Well, have we reached peak Sturgeon?
Until Monday I had thought of the First Minister as the most influential politician in Britain, as many Scots do.
In fact, I’d been counting on it, hoping a timely intervention by her in the EU referendum campaign, an appeal to people across the British Isles to stay in, would do the job on crucial parts of the electorate the sleeping Labour party cannot summon to the polls.
I think I was wrong. In Sturgeon’s first intervention in the EU campaign, a speech in London on Monday, she displayed the limits of her appeal. She went on to show the limits of her ambition.
Of course in Scotland, where the leader can say anything without fear of contradiction, she marches on with 60 per cent of the vote.
But on a UK-wide platform she is being viewed differently now, and she’s aware of it.
The first thing the FM had to do on Monday was explain how, from a Scottish nationalist point of view, sharing and pooling power in the European Union is a good thing, though maintaining sharing and pooling in a United Kingdom is not.
You know, it didn’t work. Palpably, in the arm-crossed rows of the audience at the Resolution Foundation speech it didn’t work.
All day afterwards it didn’t work, as people with no connection to politics questioned me on Sturgeon’s doublethink of EU good, UK bad.
Sturgeon said it was a “misconception” that a nationalist couldn’t be in favour of pooling and sharing sovereignty, after all 28 independent nations in the EU do it. Yet Londoners saw it as a contradiction, the Sturgeon paradox.
Sturgeon made a perfectly reasonable social democratic case for the EU, I liked the architectural reference to the blitzed and restored roof of the church hall she made the speech in. Her trouble, and her limit, is that she is seen as a nationalist first, a social democrat second.

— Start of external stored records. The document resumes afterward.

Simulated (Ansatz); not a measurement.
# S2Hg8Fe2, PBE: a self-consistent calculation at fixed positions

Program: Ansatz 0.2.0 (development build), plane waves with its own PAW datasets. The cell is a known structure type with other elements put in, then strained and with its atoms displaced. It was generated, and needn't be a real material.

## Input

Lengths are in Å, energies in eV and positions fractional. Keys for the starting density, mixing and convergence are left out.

And there was a heavier irony in her speech. Here was the western European politician who has reaped the most from anti-politics trying to stem the tide.
Essentially her pro-EU message is telling the unleashed forces that have consigned everything from Scottish Labour to the Bush dynasty to the political dustbowl, to go no further. Here was Britain’s most revolutionary politician in defence of the established order.
It is tribute to her skills that she continues as an insurgent while living within another Sturgeon paradox.
We know a Brexit is the first bus to a Scottish independence referendum but Sturgeon made it crystal clear she would not welcome one in the wake of the UK leaving the EU.
She needs this vote to go for Europe. Otherwise we would be propelled into an unbalanced, German-dominated EU in which Scots would face the choice of being governed from Britain or Berlin.
Sturgeon cannot afford a second referendum now because she knows she’d lose.
The risk-taker in Salmond would pounce at a second go; Sturgeon shows extreme caution on everything from the constitution to the council tax.
She’s radical in one respect. The FM makes a well-finessed case for immigration, and Scotland needs more immigrants.
How far she can push that argument before an immigrant-averse electorate push back I do not know.
But I hope, like Merkel, she is willing to burn some political fuel confronting voters on the issue, because few other politicians show much courage when facing that uncomfortable truth.